In addition to registering new voters in immigrant and refugee communities in Portland and Lewiston, she said, the alliance will use a database of existing voters to contact those who rarely cast ballots.

"We're going to engage anybody we can," Thompson said.

Thompson said the alliance has state and federal political-action committees that will endorse candidates, but the voter drive is separate from that process and is not geared toward promoting candidates.

The effort is part of a national campaign to organize voters that is loosely coordinated by the Washington-based Center for Community Change.

Some observers say the Maine campaign may help Democrats more than Republicans, as Mainers prepare to cast ballots on Nov. 4 for president, a U.S. senator, two members of the U.S. House and all 186 state legislators.

"I would take them at their word" that the alliance is not trying to drum up support for anyone in particular, said Julie O'Brien, executive director of the Maine Republican Party. But she said the alliance's positions on issues such as health care and the environment "seem to be those that Democrats would be likely to support."

If the alliance succeeds in putting 1,000 volunteers into the field, O'Brien said, "that's a massive effort" to boost voter turnout.

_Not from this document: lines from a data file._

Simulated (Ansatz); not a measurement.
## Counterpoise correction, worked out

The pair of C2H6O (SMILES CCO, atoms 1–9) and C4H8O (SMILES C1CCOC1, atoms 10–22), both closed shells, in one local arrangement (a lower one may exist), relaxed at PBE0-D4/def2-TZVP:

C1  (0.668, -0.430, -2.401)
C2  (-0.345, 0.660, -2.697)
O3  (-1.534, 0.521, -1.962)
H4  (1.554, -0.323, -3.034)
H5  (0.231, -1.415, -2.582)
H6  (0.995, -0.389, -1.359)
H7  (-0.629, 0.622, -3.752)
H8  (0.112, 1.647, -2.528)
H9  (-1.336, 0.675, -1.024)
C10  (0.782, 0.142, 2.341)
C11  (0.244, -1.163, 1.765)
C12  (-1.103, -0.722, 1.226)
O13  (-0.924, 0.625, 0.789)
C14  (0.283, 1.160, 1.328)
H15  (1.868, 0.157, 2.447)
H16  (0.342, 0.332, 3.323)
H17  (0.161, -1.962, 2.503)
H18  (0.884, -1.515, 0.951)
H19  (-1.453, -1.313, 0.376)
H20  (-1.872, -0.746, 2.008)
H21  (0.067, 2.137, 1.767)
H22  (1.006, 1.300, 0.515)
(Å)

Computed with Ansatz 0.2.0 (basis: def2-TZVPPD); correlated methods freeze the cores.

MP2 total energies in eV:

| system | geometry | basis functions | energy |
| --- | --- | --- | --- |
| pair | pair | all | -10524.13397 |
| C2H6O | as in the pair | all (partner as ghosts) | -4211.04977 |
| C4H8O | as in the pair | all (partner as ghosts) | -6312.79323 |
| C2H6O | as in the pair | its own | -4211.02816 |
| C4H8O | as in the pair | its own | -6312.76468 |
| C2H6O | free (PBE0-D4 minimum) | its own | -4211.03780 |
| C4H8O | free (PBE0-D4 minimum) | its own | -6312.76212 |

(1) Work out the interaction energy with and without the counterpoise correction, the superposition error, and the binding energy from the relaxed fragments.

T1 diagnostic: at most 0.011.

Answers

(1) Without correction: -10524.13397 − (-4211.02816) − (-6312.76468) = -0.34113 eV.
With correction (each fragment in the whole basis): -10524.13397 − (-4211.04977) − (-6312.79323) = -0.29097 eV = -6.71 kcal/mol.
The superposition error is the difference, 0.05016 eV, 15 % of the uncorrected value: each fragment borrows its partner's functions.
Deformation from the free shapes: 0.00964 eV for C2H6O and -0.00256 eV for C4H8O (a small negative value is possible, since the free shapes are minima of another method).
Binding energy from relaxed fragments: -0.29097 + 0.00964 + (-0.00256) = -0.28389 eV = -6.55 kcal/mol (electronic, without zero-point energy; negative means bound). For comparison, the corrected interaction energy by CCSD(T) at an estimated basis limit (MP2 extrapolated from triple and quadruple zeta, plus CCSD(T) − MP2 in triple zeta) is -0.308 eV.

Rebecca Pollard, spokeswoman for the Maine Democratic Party, said she did not know enough about the alliance's effort to pass judgment on whether Democratic candidates are more likely to benefit from it. But she praised the alliance's determination to boost participation.

"I certainly think any increase in the number of voters is good for democracy," she said.

In top-of-the-ticket races this year, Democrat Barack Obama and Republican John McCain are fighting it out for the presidency.

GOP Sen. Susan Collins hopes to beat back a challenge from Democrat Tom Allen, a congressman from the 1st Congressional District who is leaving the House after more than a decade in office. Herbert Hoffman, an independent, also will be on the ballot.

The race for Allen's soon-to-be-vacant 1st District seat pits Democrat Chellie Pingree against Republican Charles Summers.

In the 2nd Congressional District, incumbent Democratic Rep. Michael Michaud faces Republican challenger John Frary.

Both major parties are vying for control of the Legislature, where Democrats currently have a slim majority in the 35-member Senate and a substantial majority in the 151-member House of Representatives.